Tuesday, June 15, 2021

Ballerina Boys, directed by Martie Barylick and Chana Gazit

 Most parodies are written out of admiration rather than contempt.  It is hard to make the mimetic effort unless one has enough sympathy to identify with the parodee.

-- Dwight Macdonald, Parodies (The Modern Library, 1960)

I'm not sure but that, for parodies to really work, and get their effects in the same way the object parodied works and gets its effects, there has to be a controlling vision commensurate in certain key respects with the original one. 

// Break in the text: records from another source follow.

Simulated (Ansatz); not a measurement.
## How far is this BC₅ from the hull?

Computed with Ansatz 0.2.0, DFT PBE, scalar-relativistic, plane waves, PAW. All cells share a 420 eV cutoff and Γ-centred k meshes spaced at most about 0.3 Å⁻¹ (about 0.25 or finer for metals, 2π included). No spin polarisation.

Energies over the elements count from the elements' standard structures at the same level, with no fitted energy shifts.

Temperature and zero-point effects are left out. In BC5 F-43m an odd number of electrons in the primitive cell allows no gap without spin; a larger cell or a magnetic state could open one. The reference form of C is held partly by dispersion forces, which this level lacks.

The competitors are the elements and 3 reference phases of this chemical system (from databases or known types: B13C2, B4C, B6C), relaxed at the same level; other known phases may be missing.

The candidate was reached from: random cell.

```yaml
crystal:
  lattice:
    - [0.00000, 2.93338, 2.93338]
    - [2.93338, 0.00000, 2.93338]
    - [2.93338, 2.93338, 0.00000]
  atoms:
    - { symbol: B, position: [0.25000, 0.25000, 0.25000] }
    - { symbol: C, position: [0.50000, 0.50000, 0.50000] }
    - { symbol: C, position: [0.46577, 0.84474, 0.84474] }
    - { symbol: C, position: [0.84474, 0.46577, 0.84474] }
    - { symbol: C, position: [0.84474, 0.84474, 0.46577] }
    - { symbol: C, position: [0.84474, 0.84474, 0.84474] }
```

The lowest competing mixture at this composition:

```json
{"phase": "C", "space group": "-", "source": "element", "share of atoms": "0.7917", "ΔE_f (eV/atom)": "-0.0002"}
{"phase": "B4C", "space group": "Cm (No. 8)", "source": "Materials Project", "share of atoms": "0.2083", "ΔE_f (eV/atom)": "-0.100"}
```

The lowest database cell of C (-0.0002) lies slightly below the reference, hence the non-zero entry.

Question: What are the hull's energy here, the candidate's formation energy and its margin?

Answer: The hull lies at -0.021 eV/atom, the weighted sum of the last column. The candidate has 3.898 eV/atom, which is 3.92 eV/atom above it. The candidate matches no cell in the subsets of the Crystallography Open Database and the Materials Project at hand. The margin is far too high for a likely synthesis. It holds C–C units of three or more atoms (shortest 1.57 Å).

-- Arlene Croce on Peter Anastos's parody of Jerome Robbins:  Yes, Virgina, Another Piano Ballet, for Les Ballets Trockadero de Monte Carlo (The New Yorker, May 7 1977).


When I tell some people that I take ballet class I am often asked (mostly by men) if I wear a tutu.  I usually respond that I don't, but men in Les Ballets Trockadero de Monte Carlo do.  As founder and choreographer of  The Trocks (as they are often called) Peter Anastos says in this documentary, part of American Masters on PBS, "We were trying to upend traditional ballet but we were also trying to affirm traditional ballet."  My family gets tired of my statement "the best comedy is the most serious," but The Trocks are serious, beautiful and funny, with the men in drag and dancing on point.  Of course many Balanchine ballets make me laugh with pleasure at the intricate choreography and some of his ballets (Union Jack, for instance) have intentional humor that The Trocks use in tribute (Stars and Stripes), but mostly what The Trocks do is to skewer the warhorses, such as Giselle and Swan Lake, which just need a little push to become effective parody in the affectionate and beautiful dancing by The Trocks.

Les Ballets Trockadero de Monte Carlo has been successfully ahead of its time, starting shortly after the Stonewall riots in 1969 and surviving to dance in the 50th anniversary celebration of that significant event, in a more inclusive world.